Filled to the brim with stories about his father, nicknamed The Great Santini due to his time as a fighter pilot for the Marines, Conroy lays out a somewhat chronological, and a bit repetitive as a result, story that shows the great strides his father took to mend, in his own way, his relationship with his children. Conroy speaks openly about the conflicted relationship he had with his father as an adult, the way his father was proud of him – even though much of Conroy’s success was built on how his father and mother raised him and his siblings, and also Conroy’s relationship with his siblings. In one heart-breaking chapter he talks about his younger brother Tom and the events leading up to his suicide. In another, he speaks about his sister, Carol Ann, and the tumultuous relationship they have had. What impressed me most was that while it was obvious there were issues in his relationships with those siblings, Conroy is also quick to point out their strengths and talents – not to make an excuse for what has been going on, but rather to show that there are other sides to them.
What I learned while reading through The Death of Santini, most importantly, was just how lucky I was to have a kind father. When you grow up in a household where the biggest conflict is a fight (verbal) between parents, as a child you may think that life sucks but out there, maybe even down the street, there’s a child growing up like Pat did, who is not only abused physically himself, but subject to seeing the abuse heaped on his other parent as well. At one point, Pat even mentioned that he looked forward to his father going away – a concept I cannot even wrap my head around.
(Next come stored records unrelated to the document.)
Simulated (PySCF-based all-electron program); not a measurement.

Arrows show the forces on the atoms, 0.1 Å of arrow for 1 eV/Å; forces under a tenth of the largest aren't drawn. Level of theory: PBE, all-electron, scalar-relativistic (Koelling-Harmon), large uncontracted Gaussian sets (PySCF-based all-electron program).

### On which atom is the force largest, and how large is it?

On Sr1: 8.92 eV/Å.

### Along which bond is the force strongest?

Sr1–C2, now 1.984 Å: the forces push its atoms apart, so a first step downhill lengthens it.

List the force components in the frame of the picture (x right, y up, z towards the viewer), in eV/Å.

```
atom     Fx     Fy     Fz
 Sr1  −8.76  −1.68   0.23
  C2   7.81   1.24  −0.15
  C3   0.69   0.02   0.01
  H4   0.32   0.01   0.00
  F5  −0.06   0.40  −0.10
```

This is not a memoir to read for happy, fuzzy feelings about the father-son relationship. Pat’s relationship with his father is complex and filled with pain. It’s an interesting story and there is no doubt that Pat is a masterful storyteller, but it’s best to take in small doses. I read it quickly and at the end felt so much despair it was hard to shake myself out of the funk it put me in. But then again, most of Conroy’s books do that to me so I should have expected it.
If you are interested in Conroy’s books (or even the movies) and the inspiration that caused them to be written, I’d recommend this memoir. It will give a good look at the circumstances surrounding not only the writing of the books, but also what was happening as they were produced into movies and as Pat went on his book tours.